I’d like to think that a lot of what we write about here on the blog can be just as interesting today as it was when it was written. And since we have other things in the works but nothing new today, here are some oldies from the blog that may still be of interest (and certainly, this is not an exclusive list). I know some of you have been reading for years, and this may be old stuff, but it may be new to some of you. Here are a sampling of oldies that should have some relevance for the upcoming season.
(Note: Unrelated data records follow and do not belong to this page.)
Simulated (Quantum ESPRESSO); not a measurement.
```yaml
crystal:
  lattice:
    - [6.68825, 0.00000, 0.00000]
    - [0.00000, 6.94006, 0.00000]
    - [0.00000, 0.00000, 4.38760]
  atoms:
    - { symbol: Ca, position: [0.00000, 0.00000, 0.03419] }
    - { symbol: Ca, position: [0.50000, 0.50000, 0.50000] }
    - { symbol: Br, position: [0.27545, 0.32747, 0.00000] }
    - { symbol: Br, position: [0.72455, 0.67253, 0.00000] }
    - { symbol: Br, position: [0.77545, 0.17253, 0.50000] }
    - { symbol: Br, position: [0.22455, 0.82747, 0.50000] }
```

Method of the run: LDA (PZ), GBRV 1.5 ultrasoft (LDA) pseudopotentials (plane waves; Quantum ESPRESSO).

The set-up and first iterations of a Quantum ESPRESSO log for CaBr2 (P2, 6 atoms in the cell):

Back in June 2006, Doug took a quick look at coaching changes and lurking variables, and whether teams that change coaches are more likely to improve than those that keep the same coach. Since that was written, 24 teams finished with 5 or fewer wins (2005-2007). 12 changed coaches; 12 did not. The updated numbers for the 0-3 win group are 18-1-0 (improve-same-decline) for the changers and 10-1-2 for the same coaches. For the 4-5 win group, the numbers are 21-0-3 for the changers, and 35-6-10 for the same coaches. Interestingly, of the twelve coaches who returned to start the next season after winning five or fewer games, eleven are already gone. Only Jeff Fisher is still coaching.
In July 2007, in my first official post on the PFR blog, I looked at teams moving into new stadiums, and how they enjoyed strong home field advantages in their second years in the new stadiums. That post was written in regard to the upcoming Cardinals season, and Arizona would end up going 6-2 at home and 2-6 on the road. Adding in the Cardinals to the previous data, the second year in a new stadium winning percentage is 0.628 at home and 0.391 on the road, for a +0.236 differential. For Colts fans out there, this is year two in Lucas Oil Stadium. If history is an indicator, look for the Colts to show a stronger home field advantage in 2009 now that they have a year of experience.
In September 2007, Chase asked “how much does week one matter” and then came up with a formula looking at projected wins, winning percentage through each week, and winning percentage over remainder of season. The short answer, a team's expected wins (based on the previous year's simple rating system rating) is 6 times more important than the week 1 result in predicting what will happen over the rest of the season.
Last August, Doug embarked upon the question “what is a starting quarterback worth”, by looking at QB start data and points scored. It’s a must read for those who are soon to be freaking out when their starter goes down. As an aside, I’m pretty sure Doug is responsible for the Brady injury, as he dared to hypothetically ask what New England would do without Tom Brady, concluding, ultimately, that they would be a solid 10 or maybe 11 win team without Brady.